Three out of five
Jun. 19th, 2014 08:41 pmI got home Tuesday afternoon after a (very busy, terribly exhausting, at times awfully frustrating and at times exactly wonderfully what I needed) week in England. That makes three weeks out of the last five that I have been gone. Last Thursday night Benedikt and I went out for supper after the reception at John's, and I got to catch him up on all the interesting numeracy and literacy facts about Gwen, and between that and being gone so much, I've spent quite a bit of time reflecting on those matters and figure now, just past 2.5 years, is a good time to take stock of things again.
Gwen can count to 10 in both English and German, and in English can recite numbers up to 20, though she tends to miss a few in between. She likes to climb up on the ledge next to the sand pit, count to 20, and then jump into the sand.
One time when mom was visiting and the three of us were walking home, we each had one of her hands and were counting a certain number of steps and then swinging. We'd ask Gwen to name a number, and if she cried "1" or "2" or "3", I kept asking her for a bigger number, because walking 1 or 2, or even 3 steps isn't quite enough to get momentum going for a good swing. She kept deflecting the question, and that's when I realized that though she'd developed a concept of ordinal number, and of 1-1 correlation, she hadn't any concept of cardinality, so I had to explain to her that the longer you count, the bigger the number gets. And eventually she started asking for "8" or "9" or "10".
She knows many letter tokens very well -- she can identify every letter in her alphabet puzzle -- but still struggles with letter types; if I present her with a new token that she hasn't seen before, even if she's seen the type, she doesn't always recognize it. And I can't blame her: majuscules vs. miniscules, different fonts, it's actually really hard to extrapolate away from tokens to types. But of the tokens she does know, she has a lot of associations between them and words, particularly the ones in her alphabet puzzle. She also knows which sound goes with which letter when they are spoken, thanks to numerous repetitions of phonics songs on the bike ride to and from daycare. She has one book picture book, of animals, where what she wants me to do is name each letter as she points to it. I noticed it took her awhile to learn that they need to be pointed to in a certain order, or I won't read them, or I'll correct her. I found it even more fascinating when she put a name to the action: She asked me one night, "count, mommy, count!" Which totally makes sense since that's the only other context where you point to things, in succession, and say something.

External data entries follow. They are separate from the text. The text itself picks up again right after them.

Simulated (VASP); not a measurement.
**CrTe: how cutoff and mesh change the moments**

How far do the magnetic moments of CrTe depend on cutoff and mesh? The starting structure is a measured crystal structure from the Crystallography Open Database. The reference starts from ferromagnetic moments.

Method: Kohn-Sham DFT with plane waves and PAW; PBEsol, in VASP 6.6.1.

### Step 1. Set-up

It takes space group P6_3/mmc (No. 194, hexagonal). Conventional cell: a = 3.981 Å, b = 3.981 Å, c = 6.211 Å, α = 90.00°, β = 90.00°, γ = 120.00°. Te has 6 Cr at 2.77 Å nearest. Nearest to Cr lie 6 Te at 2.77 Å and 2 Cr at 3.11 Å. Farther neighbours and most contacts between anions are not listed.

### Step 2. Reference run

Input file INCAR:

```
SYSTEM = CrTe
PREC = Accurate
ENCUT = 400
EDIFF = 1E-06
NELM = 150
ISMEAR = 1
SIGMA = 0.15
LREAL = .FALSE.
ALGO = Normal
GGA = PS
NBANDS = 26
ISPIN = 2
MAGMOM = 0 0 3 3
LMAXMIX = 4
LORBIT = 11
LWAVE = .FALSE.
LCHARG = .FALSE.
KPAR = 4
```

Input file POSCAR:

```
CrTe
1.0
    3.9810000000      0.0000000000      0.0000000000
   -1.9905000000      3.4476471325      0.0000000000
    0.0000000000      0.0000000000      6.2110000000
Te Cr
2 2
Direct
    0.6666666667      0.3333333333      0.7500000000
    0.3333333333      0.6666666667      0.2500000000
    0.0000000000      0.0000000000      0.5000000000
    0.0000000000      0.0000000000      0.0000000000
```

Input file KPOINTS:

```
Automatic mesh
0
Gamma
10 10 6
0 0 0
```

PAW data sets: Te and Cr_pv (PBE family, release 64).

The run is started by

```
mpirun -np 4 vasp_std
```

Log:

One early connection that she made was between her name, herself, and written tokens of her name; this is in part because her name always gets put on to pictures that she's drawn. It was around January or February that she started pointing that string out to me, saying "name, name!", and maybe a month later when she would start asking me to put her name on things. Now, she can recognize it in many different modalities, and this morning while coloring she did a very fine, very small grouping of scribbles in one corner, very different from her usual mode of drawing, and then told me "dat's my name!" Only recently, though, has she begun to extrapolate from this. There are three round cylinders outside of daycare that she has to climb up and jump off, each one, once, every afternoon when we leave. The other day, she pointed at the raised letters molded in to one of them, and said "name!"
Her personal pronouns came in in the last three weeks or so. For a long time, she simply referred to herself as "Gwennie" (we never got "you" as a general word for "I"; that switch occured only in very particular contexts, specifically, two-place relations such as "behind you" and "beside you"); then, I suddenly realized that she was saying "Ich". About a week later, it had become "I" when speaking English. We still occasionally get "Gwennie", but now, "Ich" only shows up in the context of two German phrases that she uses to the exclusion of their English counterparts: "Ich muss" ("I must", usually "I muss peepee") and "Ich will" ("I want", used with everything. She confused the waitress at Vetter the other night when she said "Ich will food!" when ordering).
She still doesn't really have any concept of age or how old she is, even though she liberally celebrates birthdays on a near daily basis.
Each of the three weeks away, I came home to a child I hardly recognized; the first week, when we were both gone and she was staying with mom, was the most stark difference. Mom emailed at one point during the week and said "I've figured out what 'stas' means!" I hadn't even realized that that was a phrases Gwen used all the time, because I automatically knew it was a shortening of "Was ist das". But once she pointed that out, a few other phrases fell in to place: "Schwardes" is "Ich hört es" = "I hear it". I knew from context that "Schwardes" was a question "What is that noise?" but for the life of me I hadn't been able to figure out what she was trying to say. And "Willies", or even sometimes "Das willies", was "Ich will es" = "I want it". And funnily, as soon as I noticed that constant use of "Stas", she started moving towards "Was dis called?" instead.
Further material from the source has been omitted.